If A \in \mathbb{R}^{n \times n} and n is large, obtaining f(A) \in \mathbb{R}^{n \times n} explicitly can be very expensive. One way to sidestep this difficulty is to approximate v \mapsto f(A)v using the degree-k Lanczos expansion:

Q^T A Q = T \quad \Leftrightarrow \quad f(A)v \approx \lVert x \rVert \cdot Q f(T) e_1

It’s been shown by (Musco, Musco, and Sidford 2018) this approximation has the following guarantee:

\|f(\mathbf{A}) \mathbf{x}-\mathbf{y}\| \leq 2\|\mathbf{x}\| \cdot \min _{\substack{\text { polynomial } p \\ \text { with degree }<k}}\left(\max _{x \in\left[\lambda_{\min }(\mathbf{A}), \lambda_{\max }(\mathbf{A})\right]}|f(x)-p(x)|\right)

In other words, up to a factor of 2, the error \|f(\mathbf{A}) \mathbf{x}-\mathbf{y}\| is bounded by the uniform error of the best polynomial approximation to f with degree < k. For general matrix functions, this implies that finite-precision Lanczos essentially matches strongest known exact arithmetic bounds.

Modifying operators

The above approximation result suggests an idea: can we modify the existing matrix-free algorithms that rely matvec functionality v \mapsto Av to work matrix functions v \mapsto f(A)v?

This is precisely what primate enables with its matrix_function API: given a existing matrix-like object A and callable fun provided by the user, matrix_function constructs a LinearOperator that transparently converts matrix-vector products Av into products f(A)v.

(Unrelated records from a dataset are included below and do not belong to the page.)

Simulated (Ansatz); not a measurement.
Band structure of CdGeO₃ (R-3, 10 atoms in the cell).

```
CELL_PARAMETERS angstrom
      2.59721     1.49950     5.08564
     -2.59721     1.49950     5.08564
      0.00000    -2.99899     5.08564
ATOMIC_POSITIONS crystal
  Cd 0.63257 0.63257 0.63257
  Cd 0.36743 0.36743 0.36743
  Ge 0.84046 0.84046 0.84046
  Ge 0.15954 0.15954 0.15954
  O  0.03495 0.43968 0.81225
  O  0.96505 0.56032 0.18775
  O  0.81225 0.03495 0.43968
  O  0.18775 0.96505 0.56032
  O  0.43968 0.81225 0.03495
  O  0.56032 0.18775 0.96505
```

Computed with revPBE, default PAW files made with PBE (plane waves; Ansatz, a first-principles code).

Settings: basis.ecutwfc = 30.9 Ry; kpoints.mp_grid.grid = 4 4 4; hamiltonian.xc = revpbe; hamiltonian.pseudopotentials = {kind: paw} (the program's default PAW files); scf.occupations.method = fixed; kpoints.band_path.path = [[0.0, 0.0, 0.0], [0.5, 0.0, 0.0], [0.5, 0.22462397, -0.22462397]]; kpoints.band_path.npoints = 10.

As a baseline example, consider the action that adds an \epsilon amount of mass to the diagonal of A:

v \mapsto (A + \epsilon I)v

For any fixed \epsilon, imitating this matrix action can be done in three different ways:

Obtain u = Av and then add u \gets u + \epsilon \cdot v
Form (A + \epsilon I) and explicitly carry out the multiplication
Multiply v by f(A) induced by f(\lambda) = \lambda + \epsilon

Lets see what the code to accomplish this using (3) looks like:

from primate.random import symmetric
from primate.operator import matrix_function

## Random matrix + input vector
A = symmetric(150, pd = True)
v = np.random.uniform(size=A.shape[1])

## Ground truth v |-> f(A)v
Lambda, U = np.linalg.eigh(A)
v_truth = (U @ np.diag(Lambda + 0.10) @ U.T) @ v

## Lanczos approximation
M = matrix_function(A, fun = lambda x: x + 0.10)
v_test = np.ravel(M @ v)

vn, vn_approx = np.linalg.norm(v_truth), np.linalg.norm(v_test)
print(f"f(A)v norm:  {vn:.6f}")
print(f"Approx norm: {vn_approx:.6f}")
print(f"Max diff:    {np.max(np.abs(v_truth - np.ravel(v_test))):.6e}")
print(f"cosine sim:  {np.dot(v_test, v_truth) / (vn * vn_approx):6e}")

f(A)v norm:  4.392660
Approx norm: 4.392660
Max diff:    5.218048e-15
cosine sim:  1.000000e+00

Observe M matches the ground truth v \mapsto (A + \epsilon I)v. In this way, one benefit of using matrix_function is that it allows one to approximate f(A) by thinking only about what is happening at the spectral level (as opposed to the matrix level). We can check the result is identical to approach (1) and (2) above:

np.allclose(A @ v + 0.10 * v, v_truth)

True

Baseline established.

When v \mapsto f(A)v is not known

On the other hand, there are many situations where the explicit expression of the matrix polynomial corresponding to f is analytically intractable, too computationally expensive to obtain, or simply unknown. For example, consider the map:

v \mapsto (A + \epsilon I)^{-1} v

Such expressions pop up in a variety of settings, such as in Tikhonov regularization, in Schatten-norm estimation (Ubaru, Saad, and Seghouane 2017), in the Cholesky factorization of PSD matrices, and so on.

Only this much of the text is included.